UK retail sales rose by 0.4% during July, up from the -0.5% contraction seen back in June and far ahead of the analyst consensus for a lesser 0.2% increase. This saw the annual pace of sales growth rise from 2.9% to 3.5% in volume terms.
Sales volume growth after motor fuels are excluded from the data were even stronger, rising by 1.2% in July, when they had fallen by -0.7% in June. This pushed the annualised pace of growth up to 5%, from 4.4% in June.
"Retail sales posted a robust increase in July, suggesting that some recovery in consumer spending is in the pipeline," says Andrew Wishart, a UK economist at Capital Economics. "Of course, retail sales only account for about a third of total household spending, so the strength of spending on the high street could be offset by households reducing their outlay elsewhere."
Much of the growth was driven by an increase in spending at food stores and online retailers, while non-food stores saw a continued decline in footfall during the recent month, which the Office for National Statistics says is the result of consumers enjoying the warmer weather and football World Cup in the outdoors.

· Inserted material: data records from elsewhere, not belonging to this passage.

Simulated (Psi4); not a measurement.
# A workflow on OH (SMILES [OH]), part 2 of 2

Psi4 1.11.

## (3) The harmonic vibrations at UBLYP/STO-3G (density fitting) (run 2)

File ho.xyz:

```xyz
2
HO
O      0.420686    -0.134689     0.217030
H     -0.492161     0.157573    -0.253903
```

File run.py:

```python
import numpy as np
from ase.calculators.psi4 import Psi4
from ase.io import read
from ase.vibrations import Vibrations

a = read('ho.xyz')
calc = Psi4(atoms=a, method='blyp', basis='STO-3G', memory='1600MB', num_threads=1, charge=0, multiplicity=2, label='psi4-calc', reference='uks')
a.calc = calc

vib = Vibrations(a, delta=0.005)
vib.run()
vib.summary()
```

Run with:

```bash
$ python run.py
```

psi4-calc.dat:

The increase in total sales was driven primarily by a huge 4.9% month-to-month increase in the non-store sales. We doubt it is a coincidence that the jump coincided with Amazon’s Prime Day discount period, which ran from July 16 to 17. The World Cup, which encouraged people to stay at home, also might have spurred a rotation in spending from stores to online," says Samuel Tombs, chief UK economist at Pantheon Macroeconomics.
Markets care about the retail data because it is a leading indicator of economic growth and because of the influence that rising or falling consumption can have on inflation. It is inflation that central banks are attempting to contain when they raise interest rates, and rates themselves are the raison d'être for most moves in currency exchange rates.
Changes in interest rates, or hints of them being in the cards, are only made in response to movements in inflation but impact currencies because of the push and pull influence they have on international capital flows and their allure for short-term speculators.
"With the sun shining, UK retailers had another decent month in July," says James Smith, a developed markets economist at ING Group. "But now that the wind and rain are back with us, we suspect the cracks in the high street are likely to become more visible once again."
The Pound was quoted 0.19% higher at 1.2717 against the Dollar following the release but is still down 5.8% for 2018, while the Pound-to-Euro rate was down 0.23% at 1.1169 and has dropped 0.6% this year.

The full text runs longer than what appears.